While gradual and steady reductions in the need for major planned power outages are expected as improvements are made, Johnson told the CPUC, “This is probably a 10-year timeline to get to a point where it’s ratcheted down significantly. The risk is significant.”

California Gov. Gavin Newsom announced last week that a newly-appointed “energy czar” will oversee the state’s utilities. He also indicated the state could take over PG&E if it doesn’t get its act together.

“The entire system needs to be reimagined,” Newsom said. “If PG&E is unable to secure its own future … then the state will prepare itself as backup for a scenario where we do that job for them. We are gaming a state plan to address the scale of this moment.”

Earlier in the week, state Sen. Brian Dahle said he wants the Legislature to begin working on new laws to more tightly regulate PG&E.

Dahle, a Republican who represents most of California’s northernmost inland counties, said he sent a letter to Newsom in late October, asking the governor to call the Legislature back into immediate special session to start addressing the issues surrounding PG&E’s preventative shutoffs.

If the Legislature does not come back in session early, it won’t be able to begin tackling wildfire issues until the normal session begins Jan. 6.

For now, residents should expect “preemptive power safety shutoffs” to continue for the rest of the current fire season, which still has about eight weeks to go, said Philip Smyth, a utilities and power industry analyst at Fitch Ratings.

These are some of the strategies that financial, consumer and other experts are recommending as fixes for PG&E’s power woes.

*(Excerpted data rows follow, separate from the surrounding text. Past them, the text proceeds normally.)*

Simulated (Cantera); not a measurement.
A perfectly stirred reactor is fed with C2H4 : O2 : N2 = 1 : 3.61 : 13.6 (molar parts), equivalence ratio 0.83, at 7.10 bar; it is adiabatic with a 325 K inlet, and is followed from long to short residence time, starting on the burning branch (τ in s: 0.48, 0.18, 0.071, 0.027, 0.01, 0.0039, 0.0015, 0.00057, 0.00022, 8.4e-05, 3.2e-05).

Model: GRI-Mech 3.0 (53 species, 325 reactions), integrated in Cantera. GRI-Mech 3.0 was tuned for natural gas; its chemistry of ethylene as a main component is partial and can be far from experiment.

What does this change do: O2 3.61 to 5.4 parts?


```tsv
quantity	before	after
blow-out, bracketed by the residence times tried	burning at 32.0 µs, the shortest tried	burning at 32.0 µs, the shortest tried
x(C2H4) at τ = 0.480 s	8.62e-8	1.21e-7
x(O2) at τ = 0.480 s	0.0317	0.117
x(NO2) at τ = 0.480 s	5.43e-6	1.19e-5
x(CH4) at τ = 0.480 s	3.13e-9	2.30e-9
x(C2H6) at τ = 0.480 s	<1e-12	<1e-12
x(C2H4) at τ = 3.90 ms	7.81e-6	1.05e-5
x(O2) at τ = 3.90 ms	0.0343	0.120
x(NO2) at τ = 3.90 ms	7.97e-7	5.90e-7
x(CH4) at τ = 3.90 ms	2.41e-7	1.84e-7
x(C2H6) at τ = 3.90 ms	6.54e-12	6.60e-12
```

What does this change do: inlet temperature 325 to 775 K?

Sell off PG&E’s local operations to cities

In October, San Jose proposed to buy out PG&E’s operations in the city and convert them into the country’s largest customer-owned utility. In September, San Francisco made a $2.5 billion offer to take over PG&E’s power lines serving its boundaries.

PG&E, the state’s largest utility company, declared Chapter 11 bankruptcy protection from its creditors in late January because the company is facing billions of dollars in liability for wildfires that have been linked to its equipment.

That means the bankruptcy court, as well as state regulators, have some say in any such sales.

“The first thing is PG&E has to resolve its financial status by exiting bankruptcy,” said Miller, the Morningstar analyst. “As long as it is in bankruptcy and can’t access the financial markets, it won’t be able to make any of the improvements that are needed to protect from future wildfires and power shutoffs.”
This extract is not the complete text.